If sin(theta)= -.1234, find all (theta) in [-4pi,pi] that make this eq true?

[mauro125]

what i have so far:
sin is negative in QIII,QIV
sin^-1(-.1234)=-.1237

0 - .1237 = -.1237
-pi + .1237 = -3.0179
-2pi - .1237 = -6.4069
-3pi + .1237 = -9.2011

there's nothing from 0 to pi, and from -3pi to -4pi since i need where sin is negative?

Thanks for the help!

 

[Quaid]

If sin(theta)= -.1234, find all (theta) in [-4pi,pi] that make this eq true?

what i have so far:

sin is negative in QIII,QIV

sin^-1(-.1234)=-.1237

0 - .1237 = -.1237

-pi + .1237 = -3.0179

-2pi - .1237 = -6.4069

-3pi + .1237 = -9.2011

there's nothing from 0 to pi, and from -3pi to -4pi since i need where sin is negative?

Hello Mauro:

Is the digit 2 highlighted in red a typo? (I got -9.3011, rounded.)

The interval phrase (also in red) is backwards; -4 is a smaller value than -3, so write "from -4pi to -3pi"

The rest of your results look good!

Now use the same periodicity, to determine the four positive solutions.

Cheers

 

[mauro125]

Hello Mauro:

Is the digit 2 highlighted in red a typo? (I got -9.3011, rounded.)

The interval phrase (also in red) is backwards; -4 is a smaller value than -3, so write "from -4pi to -3pi"

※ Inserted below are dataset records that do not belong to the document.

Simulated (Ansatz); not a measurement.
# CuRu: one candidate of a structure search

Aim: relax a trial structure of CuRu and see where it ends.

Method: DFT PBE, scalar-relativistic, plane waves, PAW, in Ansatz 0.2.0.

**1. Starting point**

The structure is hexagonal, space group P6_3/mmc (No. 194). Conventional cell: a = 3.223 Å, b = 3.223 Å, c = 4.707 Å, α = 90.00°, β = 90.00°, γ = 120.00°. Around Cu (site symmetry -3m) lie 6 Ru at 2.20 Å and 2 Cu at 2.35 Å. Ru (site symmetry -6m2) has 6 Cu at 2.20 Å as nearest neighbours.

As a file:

The rest of your results look good!

Now use the same periodicity, to determine the four positive solutions.

Cheers

yes a typo on my part, i also got -9.3011.
since I'm going CW to get negtive values isn't -3pi before -4pi? Also since my problem is only asking for values from [-4pi,pi] and from zero to pi falls on QI, II those values are not being asked for? i'm no expert tho so correct me if im wrong and thank you very much for your time and input

 

[Quaid]

since I'm going CW to get negtive values isn't -3pi before -4pi?

Okay. But, you could also have started at -4Pi and gone counter-clockwise to reach -3Pi. Then you would have written "from -4Pi to -3Pi", yes?

When we express intervals on the Real number line, there is a standard to avoid ambiguity. The standard is to go from left to right.

(This is why the exercise does not state [Pi, -4Pi], either.)

my problem is only asking for values from [-4pi,pi] …

Right you are, by Jove! (My tired 'ol peepers saw '4' where there is none.)

 

[mauro125]

Okay. But, you could also have started at -4Pi and gone counter-clockwise to reach -3Pi. Then you would have written "from -4Pi to -3Pi", yes?

When we express intervals on the Real number line, there is a standard to avoid ambiguity. The standard is to go from left to right.

(This is why the exercise does not state [Pi, -4Pi], either.)

forgive me I didn't want to seem like I know what I'm talking about I just started trig so thank you for clarifying. also, I don't need values from from -4pi to -3pi right 'cause they would fall on where sin(QI,QII) is positive?